(Reuters) -The United Auto Workers (UAW) union said on Wednesday that about 3,900 of its members working at Mack Trucks ratified a new five-year contract, ending a month-long strike at the Volvo Group-owned company.
The move comes after union workers overwhelmingly rejected a tentative deal in October that included a 19% pay raise and a $3,500 ratification bonus, complaining that the raise was too small to keep up with inflation.
Mack Trucks said that under the new contract, the average wage increase over five years would be 36%, with an average immediate raise for all covered employees of nearly 15%.
For employees not yet at the top rate, which represents nearly half the total workforce, the average pay hike over five years would be 55%, with an average immediate wage increase of more than 20%, the company said in an emailed statement on Thursday.
“After 39 days on strike, UAW members at Mack Trucks have voted by 93% to ratify their new contract with significant local improvements,” the union said in a post on messaging platform X, previously known as Twitter.
Mack Trucks said the new contract covered its employees at facilities in Pennsylvania, Maryland and Florida.
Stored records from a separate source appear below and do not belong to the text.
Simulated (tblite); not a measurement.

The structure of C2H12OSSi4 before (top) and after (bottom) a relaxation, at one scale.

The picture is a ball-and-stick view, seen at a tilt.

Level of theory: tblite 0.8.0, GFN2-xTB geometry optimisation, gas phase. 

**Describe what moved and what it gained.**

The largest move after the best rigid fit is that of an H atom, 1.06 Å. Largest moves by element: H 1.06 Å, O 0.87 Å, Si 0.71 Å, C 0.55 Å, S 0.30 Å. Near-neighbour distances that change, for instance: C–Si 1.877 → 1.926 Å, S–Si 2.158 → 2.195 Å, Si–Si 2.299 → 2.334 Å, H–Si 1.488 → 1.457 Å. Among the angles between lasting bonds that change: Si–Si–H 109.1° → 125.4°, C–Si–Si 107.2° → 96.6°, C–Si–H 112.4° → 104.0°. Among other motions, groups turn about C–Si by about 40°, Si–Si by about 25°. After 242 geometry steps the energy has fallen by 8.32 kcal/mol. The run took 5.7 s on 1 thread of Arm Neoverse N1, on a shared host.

The deal comes as the UAW is in the midst of labor ratification votes at Detroit’s Big Three automakers, where workers went on strike for more than six weeks seeking better wages, working conditions and cost-of-living adjustments.
General Motors’ tentative labor deal with the union closed in on ratification as the votes were counted on Wednesday. Voting at Ford and Stellantis is still underway, and workers at both companies were favoring ratification by comfortable margins.
Mack Trucks, which was bought by Volvo in 2000, is one of North America’s largest makers of medium-duty and heavy-duty trucks.